Tens of Thousands of Students Protest Job Quotas in Bangladesh’s Streets
Tens of thousands of students blocked the main streets of Bangladesh’s capital, Dhaka, on Thursday, demanding that quotas for civil service jobs be abolished and those jobs given to candidates on the basis of merit.
The protests broke out after a Dhaka court recently reinstated quotas for government jobs, which were abolished by a government order in 2018 following another countrywide student protest. The appellate division halted the new ruling for four weeks on Wednesday, but that did not quell the demonstrations.
Protesting students blocked entry and exit points as well as key intersections in Dhaka, one of the world’s most crowded cities, causing major traffic congestion. The demonstrations also severely affected Dhaka’s only metro rail route.
Students broke a police barricade in Dhaka’s Shahbag area on Thursday evening to conduct a large sit-in. Some protesters also climbed police vehicles meant to disperse the disruptive gatherings.
“Due to the quota system, talented students cannot launch important jobs where talented people are required, like teaching at primary schools,” Akram Hossain, who was among the coordinators during the anti-quota movement in 2018, said in a phone interview.
Bangladesh reserves more than 50 percent of government jobs for quota holders, including the grandchildren of freedom fighters who took part in the country’s war of independence in 1971. Student leaders say those quotas are among many that are unacceptable now.
In 2018, students across the country staged demonstrations against the existing quota system, which guaranteed that quota holders would get more than half of government jobs. Following weeks of widespread protests, the government, led by Bangladesh’s longest-serving prime minister, Sheikh Hasina, announced that quotas would be abolished and government jobs would be awarded based on a merit system.
Mr. Hossain, the 2018 protest coordinator who attended Thursday’s demonstrations in Dhaka, said the current movement this time is more organized because six years ago students feared attacks from the student wing of the ruling party. He added that in 2018, organizers used fake social media accounts to spread the word about marches and other gatherings while dodging the government’s eyes.

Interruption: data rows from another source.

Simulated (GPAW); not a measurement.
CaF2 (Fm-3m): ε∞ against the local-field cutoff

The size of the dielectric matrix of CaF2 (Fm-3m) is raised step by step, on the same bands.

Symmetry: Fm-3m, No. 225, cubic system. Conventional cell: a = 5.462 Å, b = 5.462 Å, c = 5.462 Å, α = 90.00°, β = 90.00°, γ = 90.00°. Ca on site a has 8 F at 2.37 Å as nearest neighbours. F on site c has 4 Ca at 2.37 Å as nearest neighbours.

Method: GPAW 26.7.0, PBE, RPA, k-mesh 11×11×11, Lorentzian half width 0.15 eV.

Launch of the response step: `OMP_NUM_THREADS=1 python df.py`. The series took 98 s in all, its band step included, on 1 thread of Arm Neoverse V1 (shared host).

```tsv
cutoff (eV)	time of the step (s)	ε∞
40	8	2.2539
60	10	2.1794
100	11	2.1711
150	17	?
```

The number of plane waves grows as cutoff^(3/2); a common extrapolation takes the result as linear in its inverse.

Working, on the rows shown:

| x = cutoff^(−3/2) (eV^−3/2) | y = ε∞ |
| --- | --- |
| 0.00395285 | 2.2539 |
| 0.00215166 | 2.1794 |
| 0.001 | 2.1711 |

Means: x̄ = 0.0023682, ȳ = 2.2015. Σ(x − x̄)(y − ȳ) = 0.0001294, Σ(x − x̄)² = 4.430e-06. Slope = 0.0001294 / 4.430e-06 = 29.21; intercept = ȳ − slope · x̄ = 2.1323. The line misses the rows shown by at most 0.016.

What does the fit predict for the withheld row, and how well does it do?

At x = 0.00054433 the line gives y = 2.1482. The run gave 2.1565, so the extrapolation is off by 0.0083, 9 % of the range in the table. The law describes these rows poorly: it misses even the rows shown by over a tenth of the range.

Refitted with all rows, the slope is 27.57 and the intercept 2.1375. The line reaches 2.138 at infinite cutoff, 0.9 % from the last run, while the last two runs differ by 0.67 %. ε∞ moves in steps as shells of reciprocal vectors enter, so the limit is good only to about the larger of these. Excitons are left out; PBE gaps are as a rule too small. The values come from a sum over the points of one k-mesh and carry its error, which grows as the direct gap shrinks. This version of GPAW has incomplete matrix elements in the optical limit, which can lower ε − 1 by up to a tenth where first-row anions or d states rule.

Apart from the students of the University of Dhaka, the largest university in Bangladesh, students from other elite schools also joined protests in the cities Chattogram, Comilla, Rajshahi and Sylhet. Student leaders said police officers used bullets and batons to disperse protests at the Comilla University in Comilla, a southeastern Bangladesh city.
“We want the government to call for a special parliament session and take a decision about our demand,” Sarjis Alam, a coordinator of the current protests, said, his voice, strained and cracking from relentless chanting.